It's strange how you find yourself changing...I used to love wondering around a good old bricks 'n mortar store but more and more my inner curmudgeon is pushing me towards the...increasingly alluring...online shopping experience.
Case in point, a spur-of-the-moment venture into Barneys yesterday...part of an on-going quest to find some dark denim jeans for Mr. Heb (6'7"...won't shop online unless 100% sure size is correct). Ever wondered what kind of outfit gets you a virtually non-existent level of service at Barneys? Allow me to answer that...
I'm not sure if it was the sheer density of pattern...or the fact that my hair was decidedly un-kempt...or maybe they just didn't like brown...but an expedition to locate some APC jeans for Mr. Heb turned into a self-service experience. In a department with (optimistically) six other people in it, no one said hello. After finding the APC area...the jeans...and the size...we then showed ourselves to the changing rooms...where someone finally appeared and asked Mr. Heb is he wanted to try something on.

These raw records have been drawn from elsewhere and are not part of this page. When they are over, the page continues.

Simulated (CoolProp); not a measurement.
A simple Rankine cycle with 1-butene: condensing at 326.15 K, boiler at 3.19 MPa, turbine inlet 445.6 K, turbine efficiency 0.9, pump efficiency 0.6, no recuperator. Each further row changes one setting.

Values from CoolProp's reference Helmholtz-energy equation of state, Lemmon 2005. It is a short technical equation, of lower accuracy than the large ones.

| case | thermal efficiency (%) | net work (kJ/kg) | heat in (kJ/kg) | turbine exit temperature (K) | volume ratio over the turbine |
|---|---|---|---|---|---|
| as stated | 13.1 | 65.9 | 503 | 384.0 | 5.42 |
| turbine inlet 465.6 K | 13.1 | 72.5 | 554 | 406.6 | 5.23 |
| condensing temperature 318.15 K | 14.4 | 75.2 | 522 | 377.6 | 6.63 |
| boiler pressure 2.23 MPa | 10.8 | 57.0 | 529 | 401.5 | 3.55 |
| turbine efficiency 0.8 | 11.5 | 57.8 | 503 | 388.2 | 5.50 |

Now, while I don't enjoy a constant barrage of "can I help you?" or "that would look so cute on you" (especially in reference to something that I wouldn't be caught dead in)...I do like some assurance that I'm not completely invisible. Oh, wait...I wasn't completely invisible...I did get a very dirty look when I sat on a chair outside the changing rooms. Yes, I know they're the men's changing rooms...and, yes, I know that I am a woman...but only in certain parts of America am I treated like a perverted leper for taking a seat. It could just be that instead of obtaining a thrill from the fact that a strange man is getting changed (behind closed doors) several feet away I am waiting for the man I came into the store with to try on a pair of pants and ask the inevitable "does my bum look big in this?" question.
I'd love to say at this point that we removed ourselves from the store without making a purchase. However, Mr. Heb's jeans quest has been going on for some time now...the APC jeans fitted perfectly...and it would have been a case of "cutting off nose to spite face" not to have bought them. Now, if you'll excuse me, I am going to browse around a few virtual boutiques...
I think your post is a prime example of today's so-called sales associates and their lack of gracious helpfulness. They act as though they're doing us a huge favor by letting us in the door. I find the same appalling lack in bartenders. Does no one take pride in their work? Who's hiring these people?
i totally prefer online shopping. customer service is one of the many gripes i have with real-life stores.
as for your appearance... today i had to run out on a quick errand, and i wore my pajamas, a coat, boots and a hat. a man asking for money from everyone went silent as i walked past, and then he resumed. which would you rather, being snubbed by sales associates, or being snubbed by the homeless?
oh you really shouldn't. maybe they were utterly bummed out since they knew some of them were going to be fired next week, or maybe a few people already were. it's a depressing time in retail. probably had nothing to do with you at all.
when i go into barneys, or a shop like the yy boutique, i always want to be left alone. i don't care what the reason is that my wish always happens to come true. ;)
I think your outfit is great; if their bad service is in anyway connected to what their snooty preconception of "fashion" should be, that's even more of a shame. As for being "unkempt"--if this is indeed "unkempt," it pales in comparison to the "bohemian" "style" sported by many big-spending celebrities and heralded by magazines as the best thing ever. How ironic.